Cole Moreton,
Hungry for Home:
Leaving the Blaskets:
A Journey from the Edge of Ireland

(Penguin, 2001)

Pico Iyer,
The Global Soul:
Jet Lag, Shopping Malls,
and the Search for Home

(Vintage, 2001)

The Great Blasket is an island off the far west coast of Ireland that today lies uninhabited. It was not always so. The final evacuation was a day in November 1953 when a boat left carrying a group of the last islandman accompanied by Irish government officials. Thus ended the history of human occupancy, what had begun a thousand years ago with a group of monks of the Celtic Church landing on a desolate island. That final boat trip (not, as becomes clear in the book, a sorrowful one for the islanders) meant that no living community remained to bear witness to the story Cole Moreton wishes now to tell in Hungry for Home: Leaving the Blaskets, the story of the island's recent history and the circumstances of its abandonment. Of necessity therefore the book leans less towards anthropology, in the tradition for instance of Hugh Brody's Maps and Dreams, and more towards social archaeology.

The author's task is a difficult one -- first to gain for himself insight into the life of a vanished community, and second to convey this hard-won insight to readers whose life experiences are likely to be rooted in a contemporary urban environment. That he largely succeeds in this is the more remarkable for the fact that he is not himself Irish or of Irish decent, but an English journalist who, on holiday in County Kerry (that region of Ireland closest to the Great Blasket) became intrigued as to how and why the island community died.
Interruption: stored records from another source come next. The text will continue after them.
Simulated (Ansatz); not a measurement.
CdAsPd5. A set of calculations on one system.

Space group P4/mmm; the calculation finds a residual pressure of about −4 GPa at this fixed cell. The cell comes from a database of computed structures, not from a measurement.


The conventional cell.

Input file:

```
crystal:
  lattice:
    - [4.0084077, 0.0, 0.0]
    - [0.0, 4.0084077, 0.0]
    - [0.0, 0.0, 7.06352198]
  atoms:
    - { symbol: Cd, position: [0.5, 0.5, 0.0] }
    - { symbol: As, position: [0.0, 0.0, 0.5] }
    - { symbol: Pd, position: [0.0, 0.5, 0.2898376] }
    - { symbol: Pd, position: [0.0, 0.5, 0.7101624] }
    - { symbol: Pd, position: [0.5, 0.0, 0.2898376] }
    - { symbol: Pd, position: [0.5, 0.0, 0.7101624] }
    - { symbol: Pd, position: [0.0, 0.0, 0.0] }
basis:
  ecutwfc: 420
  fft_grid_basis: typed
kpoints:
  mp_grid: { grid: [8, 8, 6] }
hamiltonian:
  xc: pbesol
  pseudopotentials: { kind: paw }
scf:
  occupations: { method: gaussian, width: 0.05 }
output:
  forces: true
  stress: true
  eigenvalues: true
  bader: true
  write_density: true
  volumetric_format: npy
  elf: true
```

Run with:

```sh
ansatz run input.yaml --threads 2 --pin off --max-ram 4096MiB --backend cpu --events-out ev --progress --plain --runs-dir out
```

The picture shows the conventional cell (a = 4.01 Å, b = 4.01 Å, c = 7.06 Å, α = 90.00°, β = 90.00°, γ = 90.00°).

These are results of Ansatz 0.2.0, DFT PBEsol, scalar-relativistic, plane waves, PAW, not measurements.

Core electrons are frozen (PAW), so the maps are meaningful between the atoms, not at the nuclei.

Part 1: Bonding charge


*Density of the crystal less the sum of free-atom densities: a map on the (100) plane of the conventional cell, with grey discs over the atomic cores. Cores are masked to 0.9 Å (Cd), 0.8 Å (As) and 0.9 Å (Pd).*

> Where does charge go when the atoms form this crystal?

Of course there are people still alive who lived on the island and who were willing to tell him stories of the old days (in their native Irish language -- Moreton used an interpreter). The everyday life of the islanders, its hardship and joys, is told in passages of "faction" -- real events told from the imagined viewpoint of real people. Also, drawing on the several past autobiographical works of islanders themselves he shows how the Great Blasket was recognised as the last remnant of an Irish culture untouched by the ravages of colonialism and the subsequent fight to be rid of its yoke. But Moreton brings an interesting perspective to this, showing how the islanders lived precariously balanced between a poor, emerging Ireland and the wealthy United States of America that was to welcomed many of them as immigrants.

It is from those sections of the book dealing with the experiences of islanders in America that the book derives its title. It is clear that to those born into the harsh life on that storm-tossed piece of rock jutting from the sea at the edge of Europe, it occupied a place in heart and soul that the word "home" does not come close to describing or encompassing.

Moreton tells of a hunger rooted in place, ultimately in geography. In contrast Pico Iyer's search, related in his book The Global Soul: Jet Lag, Shopping Malls, and the Search for Home, is conducted in the world of today where the question "where are you from?" is becoming for more and more people more and more difficult to answer.

Iyer's search is less focused on geography and more on race/culture. This is understandable given his own Indian-American-British multicultural upbringing. He takes us on a circuitous route through our post-modern world (Los Angeles International Airport, Hong Kong, the Atlanta Olympics, England, Japan) in an attempt to find a place whose resonances match his own to the extent that he can call it Home. And this is the point. The Blasket islanders' hunger for home was doomed to remain insatiate because it looked always to a single place, a place that was distance firstly only in miles but which eventually became unreachable when erased by time.

Moreton, in retracing the train and boat journey (as far as it remains possible today) of the islanders to the new land of America attempts to recreate their sense of disorientation, wonderment and loss. Iyer, too, in Toronto meets an emigrant from India who, while lauding Canadian life, longs for his far less salubrious (but home) country. Nevertheless, Iyer argues, this sense of loss belongs to the past, as ethnic communities recreate "place" in new locations. Today home is only secondarily related, if at all, to community, monoculture or attachment to place; it can instead be a personal construct, a somewhere that each individual needs to experience and when necessary re-experience in order to feel at ease in the world.

The Blasket islanders lived in a close community where interdependence in the face of harsh conditions bred fierce loyalties -- Moreton describes how three young men risked their lives journeying in a small boat in rough seas so that a fellow islander who died might have the dignity of a timber coffin. To such people, to "feel at home" is to feel something very strongly indeed. Iyer is one of the growing band of what he terms Global Souls, those who have grown up straddling cultures (often several) and race. After a personal odyssey he at last discovers his personal home, a place, as he describes it, where his mind and body can be present at the same time, and where a flower added to a room can help concentrate the mind and consecrate the room.

There is no denying that the modern world is a fast changing one where the opportunity and time to forge membership of a strong mono-cultural community (traditionally "home") is diminishing. Hungry for Home shows what might be lost in such a headlong rush, while The Global Soul shows the global pressures fuelling the changes and what new ways are emerging to satisfy the basic human need for a sense of "home." These two books give the reader an understanding of the old and the new and allow inventory to be taken of what is being lost and what maybe is being gained.